This comes up every once in a while. I had a really nice lady who said she visited England and insisted it was High Tea, not Afternoon Tea. All I can say is that she must have gone to am American tourist spot or somewhere where they were tired of correcting Americans to have tea because I know of a place in England that calls it High Tea only because almost all of their customers are coming from the USA.
Here is an excerpt from the Tea Association of the USA on the history of it:
Anna, Duchess of Bedford, is credited with creating Afternoon Tea in 1840 when she began taking tea with a light snack around 4:00 p.m. to ward off “that sinking feeling.”
High Tea originated with the rural and working-class British, who would return to their homes at about 6:00 p.m. for a meal of potted meats, fish, cheese, salads, sweets, and a pot of strong tea.

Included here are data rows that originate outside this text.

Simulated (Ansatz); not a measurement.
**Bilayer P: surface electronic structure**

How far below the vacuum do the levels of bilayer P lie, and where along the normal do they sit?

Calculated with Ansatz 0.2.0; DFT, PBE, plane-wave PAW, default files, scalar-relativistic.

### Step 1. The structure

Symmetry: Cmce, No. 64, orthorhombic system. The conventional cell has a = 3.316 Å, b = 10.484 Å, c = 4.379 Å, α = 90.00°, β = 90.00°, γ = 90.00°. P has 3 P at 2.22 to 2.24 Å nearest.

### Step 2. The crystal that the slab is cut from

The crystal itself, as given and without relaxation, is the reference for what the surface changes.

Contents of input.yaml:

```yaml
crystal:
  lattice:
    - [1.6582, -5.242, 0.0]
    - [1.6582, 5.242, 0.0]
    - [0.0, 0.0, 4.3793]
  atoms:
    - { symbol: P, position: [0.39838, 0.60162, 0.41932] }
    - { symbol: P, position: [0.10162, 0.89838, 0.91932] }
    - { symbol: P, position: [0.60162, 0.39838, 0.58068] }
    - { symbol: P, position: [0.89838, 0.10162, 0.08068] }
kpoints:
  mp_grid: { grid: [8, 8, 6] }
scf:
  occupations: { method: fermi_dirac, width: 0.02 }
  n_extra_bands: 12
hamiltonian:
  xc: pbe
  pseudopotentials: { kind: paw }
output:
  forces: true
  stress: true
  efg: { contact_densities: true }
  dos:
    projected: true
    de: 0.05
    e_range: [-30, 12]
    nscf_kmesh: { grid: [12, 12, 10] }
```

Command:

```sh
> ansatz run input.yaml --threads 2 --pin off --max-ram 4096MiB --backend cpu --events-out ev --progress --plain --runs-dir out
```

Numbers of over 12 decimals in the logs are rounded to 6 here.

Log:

I also have an article from the Telegraph about the Queen called “How to make an afternoon tea fit for a Queen, from her former pastry chef”.
Although this misrepresentation has been around for awhile it is a classic reason just Googling it does not mean it is always true. It is so easy for someone to say they are an authority of something and accidentally spread misinformation that gets spread around the internet. This is why influencers are losing their ground.
I became a certified tea specialist because before I became one I would have believed that it is called high tea in England. I wanted to get my knowledge from the actual experts. I actually do like the lady who got this wrong and I am not giving identifiable information because my goal is not to shame her in public, but only to give the correct information.
What’s in your tea bags? Some reasons to avoid tea bags
I really like this article because it sums up most of the reasons why I do not sell bagged tea. I believe it can cause health issues and tastes bad. Although I really like this article, it did not mention that since bagged tea usually uses dust and/or fannings the tea itself goes bad quickly because of the increased surface area. So mostly likely you are steeping stale or flat tea. This might be why people in this area do not like tea. They are drinking flat, stale, bitter, and astringent tea.
I feel like there needs to be a lot more education in the area I live because many people are a couple decades behind on their tea knowledge or listen to people who do not a have accurate information. I had a lady who swore by bagged teas and she kept saying High Tea. She meant a fancy tea, but that would be low tea, tea service, or afternoon tea. She also mentioned how Watts Tea Room is no more, but she did not mention that the Pfister has Afternoon Tea. The Pfister uses the correct term and uses loose leaf tea. She mentioned a bed and breakfast in Milwaukee that just had tea service on Sundays, but the Pfister has it Saturday and Sundays and 4 times slots each day. I know there is a few months waiting period to have Afternoon Tea at the Pfister and you get what you pay for. It costs but you get a quality experience. I am trying to give that to the greater Green Bay and Fox Valley area, but old stereotypes died hard.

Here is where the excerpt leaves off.